For those of us old enough to remember LP records, we might recall that when there was a scratch on the album, the needle would sometimes get stuck in the groove. And the same sound or lyrics would keep replaying. In the groove, the tone arm couldn't find its way into the next groove. This is exactly what happens with our thoughts. They tend to keep reiterating the same messages, time and again. When they do so, we summon old memories and feelings and we struggle to engage change.
The replay of old thoughts and feelings indicates that we aren't truly present. The past is not dead in these circumstances, but alive and kicking in the present as we continue to replicate the past. This is such a wasteful way to live our lives as we move from moment to moment, wanting for change, but not understanding how to achieve it. The continuous repetition of old thoughts and feelings robs us of new experience. As well, it deprives us of the discovery of new ways of being. The groove is where fear reigns supreme. Coming out of the groove is where self-actualization appears.

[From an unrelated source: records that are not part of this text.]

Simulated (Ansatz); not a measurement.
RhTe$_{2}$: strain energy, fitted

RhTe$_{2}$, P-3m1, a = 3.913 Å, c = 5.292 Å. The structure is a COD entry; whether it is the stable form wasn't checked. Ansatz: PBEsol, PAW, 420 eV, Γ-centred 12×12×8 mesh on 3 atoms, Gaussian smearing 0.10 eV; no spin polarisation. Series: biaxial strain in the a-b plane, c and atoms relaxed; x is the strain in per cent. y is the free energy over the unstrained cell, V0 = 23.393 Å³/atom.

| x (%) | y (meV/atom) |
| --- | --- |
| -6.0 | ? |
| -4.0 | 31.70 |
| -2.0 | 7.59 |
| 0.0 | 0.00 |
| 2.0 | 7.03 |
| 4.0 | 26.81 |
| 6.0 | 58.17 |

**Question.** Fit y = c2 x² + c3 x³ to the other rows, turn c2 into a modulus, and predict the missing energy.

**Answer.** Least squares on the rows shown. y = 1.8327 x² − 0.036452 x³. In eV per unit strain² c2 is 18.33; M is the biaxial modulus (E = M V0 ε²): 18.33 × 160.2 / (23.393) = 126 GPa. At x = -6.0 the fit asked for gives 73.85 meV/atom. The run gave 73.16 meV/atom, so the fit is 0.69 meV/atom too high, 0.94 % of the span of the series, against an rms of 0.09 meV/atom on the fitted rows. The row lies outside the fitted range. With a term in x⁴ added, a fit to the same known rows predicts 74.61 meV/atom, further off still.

I have been looking at this dilemma for some time now and have learned that it is altogether possible to learn to liberate ourselves from the doldrums of the groove. To that end, I have developed a process which I call emergent thinking whereby we can learn to identify the habitual thoughts that trick us into false realities. Engaging this process we work to identify the thoughts that create our grooves. Learning to witness and observe the thoughts, rather than attaching to and becoming the thought, is where liberation commences. If you have carried a thought like, "I'm not good enough or smart enough," you don't see it as a thought, you accept it as the truth. It becomes your dominant belief and scripts your experiences and life dramas. That is where thought tricks us. The liberation comes from being able to reflect that it's only a thought.
The old thinking defends its territory, so to speak as it clings to maintain control and dominate over your beliefs and actions. This is what I refer to as the literal nature of our thought. The deception is that our thoughts instruct as to the truth of what is. In reality, they are creating that truth and imprisoning us within those confines.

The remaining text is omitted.